Posted on 11 Mar 2022
With Ukraine and Russia having all but disappeared as ferrous trading partners, EU steel buyers are calling on the bloc to review safeguard measures against other supplying regions.
“What will Brussels do now with its set of safeguard measures, so that other countries can compensate for the volumes that came from Russia and Ukraine?” an EU semi-finished steel importer ponders. “Volumes that so far came from Russia and Ukraine could potentially be supplied from other regions, many of which are also subject to import limitations.”
“ArcelorMittal Kryvyi Rih is the largest maker of long products, and some wire rod also used to come from Metinvest. They are now out of operation, and mills in Russia and Belarus will be banned from exporting,” he tells Kallanish. One interesting detail here is that “our customers want a guarantee that we do not use material that comes from Russia”, he points out.

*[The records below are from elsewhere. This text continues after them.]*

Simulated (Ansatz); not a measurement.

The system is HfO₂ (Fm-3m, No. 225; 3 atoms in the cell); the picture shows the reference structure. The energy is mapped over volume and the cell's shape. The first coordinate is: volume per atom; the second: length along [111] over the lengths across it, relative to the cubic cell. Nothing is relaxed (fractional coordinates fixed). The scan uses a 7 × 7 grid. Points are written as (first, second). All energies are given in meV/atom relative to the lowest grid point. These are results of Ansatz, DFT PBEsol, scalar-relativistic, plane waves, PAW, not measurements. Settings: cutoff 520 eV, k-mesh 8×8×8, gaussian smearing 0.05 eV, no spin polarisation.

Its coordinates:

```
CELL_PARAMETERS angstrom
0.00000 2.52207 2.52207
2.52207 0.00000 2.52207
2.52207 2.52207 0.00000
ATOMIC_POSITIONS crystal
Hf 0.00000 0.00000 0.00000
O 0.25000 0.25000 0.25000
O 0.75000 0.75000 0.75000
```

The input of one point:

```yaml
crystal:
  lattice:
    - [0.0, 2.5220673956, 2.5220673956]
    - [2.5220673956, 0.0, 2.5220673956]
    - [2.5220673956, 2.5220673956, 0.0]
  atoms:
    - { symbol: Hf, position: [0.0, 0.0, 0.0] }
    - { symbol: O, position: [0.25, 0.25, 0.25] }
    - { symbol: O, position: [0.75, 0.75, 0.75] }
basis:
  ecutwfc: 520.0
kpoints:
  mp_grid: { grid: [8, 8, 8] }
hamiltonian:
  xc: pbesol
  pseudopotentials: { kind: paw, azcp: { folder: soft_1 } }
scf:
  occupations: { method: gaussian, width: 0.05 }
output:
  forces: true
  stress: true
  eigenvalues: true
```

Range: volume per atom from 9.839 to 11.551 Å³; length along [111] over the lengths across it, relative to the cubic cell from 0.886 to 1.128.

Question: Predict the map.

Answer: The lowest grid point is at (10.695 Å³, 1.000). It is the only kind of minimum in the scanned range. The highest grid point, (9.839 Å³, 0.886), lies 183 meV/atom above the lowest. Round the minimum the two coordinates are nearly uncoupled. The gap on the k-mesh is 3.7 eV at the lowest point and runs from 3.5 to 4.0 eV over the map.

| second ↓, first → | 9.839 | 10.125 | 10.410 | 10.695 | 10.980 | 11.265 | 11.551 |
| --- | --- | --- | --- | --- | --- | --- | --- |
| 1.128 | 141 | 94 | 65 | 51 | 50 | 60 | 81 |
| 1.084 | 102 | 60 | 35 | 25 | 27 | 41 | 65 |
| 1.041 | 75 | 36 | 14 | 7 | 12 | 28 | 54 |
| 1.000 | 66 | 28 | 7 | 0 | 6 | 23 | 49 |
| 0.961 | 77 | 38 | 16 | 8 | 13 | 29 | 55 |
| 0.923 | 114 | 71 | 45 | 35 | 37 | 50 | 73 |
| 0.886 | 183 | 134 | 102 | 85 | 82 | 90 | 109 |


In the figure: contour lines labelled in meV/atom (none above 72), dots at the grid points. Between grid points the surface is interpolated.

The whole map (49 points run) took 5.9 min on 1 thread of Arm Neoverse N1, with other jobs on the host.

Apart from the three countries tainted by war, the crisis is also hitting production in Moldova, which depends heavily on Russian scrap feedstock, the importer notes.
“If you add up the quotas of those four countries for exports to the EU, you know what tonnage we are missing now, and need to get from elsewhere,” he explains. He adds that there is a lot of insecurity now, not only among steel processing firms but in the larger manufacturing industry in Europe.